When it comes to high street coffee, there’s likely one brand in particular that springs to mind.
Since its 1971 inception in Seattle’s Pike Place Market, Starbucks has become a global heavyweight in convenient, tasty, and (relatively) affordable coffee. Its colourful menu of coffee options, iced drinks, smoothies and deli-esque grub has won countless dedicated fans.
Up against such a seemingly unassailable titan, you’d think international coffee chains would be shy about encroaching upon its territory, but one Chinese brand reckons it’s up to the challenge.

Luckin Coffee Inc is the chain in question, and it’s already managed to clamber over Starbucks’ dominance in its home country.
In step with its rampant success in China, the brand is now eyeing a more aggressive international expansion strategy that has seen it open its first US location.
The US’s first Luckin Coffee chains opened on June 30th in New York, with those two being the first in what could be the pebbles preceding an avalanche across the nation.
It’s entered the market at a relatively good time, with Starbucks currently making strategic pivots under new CEO and Justin Trudeau lookalike Brian Niccol amidst a drop in US sales.

Having undercut Starbucks on price in China, it seems that the brand is pursuing a similar strategy in the US. Customers can currently pick up a $1.99 drink deal via the Luckin app. A Caffe Americano at Starbucks starts at $4.78.
Despite its success in China, Luckin Coffee hit troubled waters with a 2020 accounting scandal that saw it delisted from the Nasdaq stock exchange. Leadership changes followed the scandal, and the chain rapidly grew to overtake Starbucks in China as the country’s biggest coffee chain in 2023.
The accounting scandal saw the SEC charge Luckin with defrauding investors with illegitimate revenue figures, expenses, and net operating losses. Luckin Coffee agreed to pay a $180 million (£132mn) penalty over the charges.

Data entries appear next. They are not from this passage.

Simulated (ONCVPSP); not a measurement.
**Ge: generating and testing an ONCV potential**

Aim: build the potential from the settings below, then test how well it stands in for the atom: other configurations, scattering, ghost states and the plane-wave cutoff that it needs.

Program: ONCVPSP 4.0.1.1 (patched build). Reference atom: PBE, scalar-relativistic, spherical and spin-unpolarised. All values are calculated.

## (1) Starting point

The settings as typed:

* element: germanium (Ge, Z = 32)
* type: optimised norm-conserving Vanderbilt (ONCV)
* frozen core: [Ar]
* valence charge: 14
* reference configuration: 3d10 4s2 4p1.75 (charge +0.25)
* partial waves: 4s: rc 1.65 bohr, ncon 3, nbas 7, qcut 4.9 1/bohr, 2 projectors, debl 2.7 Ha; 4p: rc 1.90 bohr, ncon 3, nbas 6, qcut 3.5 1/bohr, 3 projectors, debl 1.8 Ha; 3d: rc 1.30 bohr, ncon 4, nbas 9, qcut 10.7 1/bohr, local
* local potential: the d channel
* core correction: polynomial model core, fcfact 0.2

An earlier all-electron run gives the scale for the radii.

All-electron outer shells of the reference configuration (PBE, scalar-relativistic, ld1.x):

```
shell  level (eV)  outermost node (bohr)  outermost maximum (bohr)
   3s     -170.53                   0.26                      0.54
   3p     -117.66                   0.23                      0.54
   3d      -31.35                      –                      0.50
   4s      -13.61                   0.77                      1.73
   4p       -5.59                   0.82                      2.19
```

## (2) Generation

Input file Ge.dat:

“Public issuers who access our markets, regardless of where they are located, must not provide false or misleading information to investors,” said Stephanie Avakian, Director of the SEC’s Division of Enforcement, in a statement at the time.
“While there are challenges in our ability to effectively hold foreign issuers and their officers and directors accountable to the same extent as U.S. issuers and persons, we will continue to use all our available resources to protect investors when foreign issuers violate the federal securities laws.”